Ron Fournier is the most self-refuting pundit in America. He never quite realizes that the Republicans are able to accomplish one thing, and one thing only. Through their total obstruction, they make it impossible for the president to lead, which then makes the public doubt the president’s leadership qualities. Mr. Fournier is fully capable of documenting the myriad ways that the Republicans are obstructing, failing to offer plausible alternatives or compromises, all the while making insincere and often ludicrous arguments in their own defense. But this never stops him from faulting the president equally, or near-equally, for being unable to overcome this Republican behavior.
This is why Mr. Fournier’s name has become a punch-line. He’s turned himself into a joke. The most glaring example of his both-sides-do-it fallacy in this particular article is his treatment of the Republicans’ decision to filibuster three straight nominees to the DC Circuit Court of Appeals.
A small but recent example of Republican obstinacy came Monday when Senate Republicans blocked Obama’s third consecutive nominee to the country’s most important Appeals Court. Their argument is ludicrous: The United States Court of Appeals for the District of Columbia Circuit does not have a caseload to merit filling the vacancies, Republicans claim. They failed to shrink the court by three seats, so they are blocking the president’s nominees.

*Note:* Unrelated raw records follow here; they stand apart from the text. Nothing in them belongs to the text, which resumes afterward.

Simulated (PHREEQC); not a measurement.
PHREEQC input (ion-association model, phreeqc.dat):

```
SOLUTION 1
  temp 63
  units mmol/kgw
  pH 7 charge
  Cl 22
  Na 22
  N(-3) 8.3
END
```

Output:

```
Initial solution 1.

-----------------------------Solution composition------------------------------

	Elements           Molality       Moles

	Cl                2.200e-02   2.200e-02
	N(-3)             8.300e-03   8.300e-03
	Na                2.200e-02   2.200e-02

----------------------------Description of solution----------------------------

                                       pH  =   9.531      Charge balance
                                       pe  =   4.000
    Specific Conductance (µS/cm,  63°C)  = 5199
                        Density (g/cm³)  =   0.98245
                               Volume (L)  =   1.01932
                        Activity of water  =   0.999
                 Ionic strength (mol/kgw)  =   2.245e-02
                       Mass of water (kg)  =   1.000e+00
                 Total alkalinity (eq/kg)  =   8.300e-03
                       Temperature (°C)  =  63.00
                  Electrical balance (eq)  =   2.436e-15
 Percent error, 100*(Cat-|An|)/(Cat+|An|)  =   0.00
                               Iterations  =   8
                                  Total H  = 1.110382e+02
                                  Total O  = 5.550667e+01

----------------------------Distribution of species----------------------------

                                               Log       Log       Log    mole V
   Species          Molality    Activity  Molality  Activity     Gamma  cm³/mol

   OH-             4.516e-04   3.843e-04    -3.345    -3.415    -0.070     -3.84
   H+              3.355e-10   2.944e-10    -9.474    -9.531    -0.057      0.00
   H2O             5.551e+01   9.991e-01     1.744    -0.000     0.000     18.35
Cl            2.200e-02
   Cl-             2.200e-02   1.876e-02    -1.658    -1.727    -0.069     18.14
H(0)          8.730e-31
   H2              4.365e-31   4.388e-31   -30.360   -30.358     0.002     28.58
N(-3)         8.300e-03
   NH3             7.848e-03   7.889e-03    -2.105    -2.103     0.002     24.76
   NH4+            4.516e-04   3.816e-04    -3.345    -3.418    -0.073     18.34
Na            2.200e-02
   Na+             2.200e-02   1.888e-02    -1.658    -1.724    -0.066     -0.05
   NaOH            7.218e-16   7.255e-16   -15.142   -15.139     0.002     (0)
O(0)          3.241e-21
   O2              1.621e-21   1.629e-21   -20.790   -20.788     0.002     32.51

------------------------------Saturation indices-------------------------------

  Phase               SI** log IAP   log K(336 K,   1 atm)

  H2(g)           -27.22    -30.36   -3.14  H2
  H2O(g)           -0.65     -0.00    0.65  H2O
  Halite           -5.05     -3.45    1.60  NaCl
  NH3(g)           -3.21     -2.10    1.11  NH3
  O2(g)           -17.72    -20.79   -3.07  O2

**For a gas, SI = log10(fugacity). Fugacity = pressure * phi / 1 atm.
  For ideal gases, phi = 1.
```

This is not about caseloads. Republicans had no trouble with the size of the court under President Bush. The data contradict the case for fewer seats. And all three of Obama’s nominees are qualified for the job. This is pure politics of obstruction.
It brings to mind what House Majority Leader Eric Cantor offered as an excuse for blocking a vote on the Senate’s immigration bill, or even a debate on the subject. “We don’t want a repeat of what’s going on now with Obamacare,” he said.
That’s the GOP motto: If Obama is for it, we’re against it. That may be enough to appease Obama haters who make up a considerable core of the Republican midterm voting bloc. It may be a strategy that works in the short term, given the president’s management failures and deception. But this is the exact wrong way for Republicans to win the emerging generation of voters, the millennials, whom polls show are far more tolerant and practical than GOP leaders in Washington.
In fairness, Democrats encourage bad behavior. For example, Senate Democrats in 2003 blocked President Bush’s nominee to the same District of Columbia Circuit that Obama is now trying to fill. Democrats were in the minority then, and no less narrow-minded or political as Senate Republicans today.
While the Democrats resisted, to one degree or another, many of George W. Bush’s judicial nominees, the only nomination to the DC Circuit who was ultimately blocked was Miguel Estrada. And, while Mr. Estrada was in many ways well-qualified for the job, the Democrats had real concerns about his partisanship because he had refused to hire liberal clerks when he had the job of reviewing them for Justice Anthony Kennedy. In other words, they had an actual reason for opposing Estrada, while the Republicans have no reason for blocking Obama’s picks other than their determination to prevent the seats from being filled. When Estrada removed his name from consideration, the Democrats confirmed his replacement as part of the Gang of 14 deal.
What we are witnessing now is a significant escalation of the obstruction of judicial appointments. It’s not enough to argue that the Democrats started it. The two situations are not equivalent. The Democrats rejected one nominee for cause, the Republicans are rejecting all nominees without cause.